I know…you might be wondering: hey, where’s Section B of Part I? You promised something on Portilla! I’ll get to that in a bit. For now, enjoy this short reflection on Luis Villoro. Oh, and Happy New Year!
Silence. I keep with this theme because I think that there must be an end to justifications, to explanations, to working ourselves over with reasons and arguments. Or, there should be an end. In the clamor of daily life, thought, there doesn’t seem to be an end. The Buddhist imperative to remain in the moment, in the feeling, in the thought, in the body and vanquish desire so as to reach a state of peace and silence conforms to the Franciscan-ascetic call for resignation and surrender to the Will of God regardless of the wants and desires of our ego; but doing these things is harder than it seems. Nevertheless, there appears to be a roadmap to, at least, approaching these calls for silence in the works of the greatest of our philosophers, who, it seems, suddenly and in spite of themselves, come to the end of the space of reasons and stand face to face with the Mystery, with the unknown, the unsayable—the unexplainable. They call it a mystical experience, a conversion experience, etc., and are affected by this in one of two ways: they either wish to honor it with quiet and silence or bow to its transformative promise by carrying out a transformation in their own persons.

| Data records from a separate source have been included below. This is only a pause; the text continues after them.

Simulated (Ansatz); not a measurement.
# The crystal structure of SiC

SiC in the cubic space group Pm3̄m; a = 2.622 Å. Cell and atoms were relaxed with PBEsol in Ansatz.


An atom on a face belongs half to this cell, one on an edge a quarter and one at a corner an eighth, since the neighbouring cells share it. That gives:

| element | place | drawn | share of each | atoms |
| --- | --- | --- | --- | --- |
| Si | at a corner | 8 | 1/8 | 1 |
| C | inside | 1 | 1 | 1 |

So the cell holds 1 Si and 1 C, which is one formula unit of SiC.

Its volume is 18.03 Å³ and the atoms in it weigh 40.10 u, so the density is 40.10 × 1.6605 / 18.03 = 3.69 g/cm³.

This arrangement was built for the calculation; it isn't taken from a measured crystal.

In his La mezquita azul, Luis Villoro recounts his own mystical experience while inside Turkey’s Blue Mosque. Villoro’s mystical experience is not unlike Portilla’s (Section B of Part I), who suddenly feels a deep unwavering peace within him, but it is more perceptual than Portilla’s. What I mean is that he “sees” connection, coherence, and totality all about him; he sees meaning and purpose; he recognizes, in what he sees, in what he hears, and in what he feels, that he is just a part of, an aspect of a greater whole. He writes: “I know that I am one of many, small, insignificant in the sea of humanity, [a humanity that] has elevated itself to the sacred throughout time” (Vislumbres de lo otro, 51). For Villoro, the mystical experience is an opportunity for humility, for resignation of ego, of self-importance. Villoro recognizes this and struggles against the demands of his own vocation (which is our vocation).
“But my vanity is still with me. I look at myself and register my words. I realize that I am thinking about what I will write, perhaps, about this moment. Then I pray: “Allow my pride to vanish, allow for the destruction of my immense vanity, that my egoism may finally be erased.” And only then do I feel, only then do I see the truth. Everything becomes forever transparent, everything is pure, held in suspense, serene and peaceful, everything is safe. The I is lost; it is small, trivial, forgotten. How wonderful that it may be this way! That everything is part of everything, that everything is one! How forever splendid the light of the universe” (Ibid., 51)
Villoro’s own struggle while within the experience itself shows that not even the presence of the unfathomable can deprive us of our habits. But that’s not the lesson we should get from Villoro’s account; the lesson is that the path to silence, the way to overcome the noise of vanity, is not within. Prayer is a call, an address to the Mystery itself, and, in his, Villoro calls for the destruction of his egoism and his vanity so as to “see the truth.” It turns out that the truth is transparent, pure, serene, peaceful, and safe—it is not the end of arguments, of justifications, of reasons, of dialectics—things that really never have an end; it is not the source or the product of power or agreement: the truth is there where the I is lost.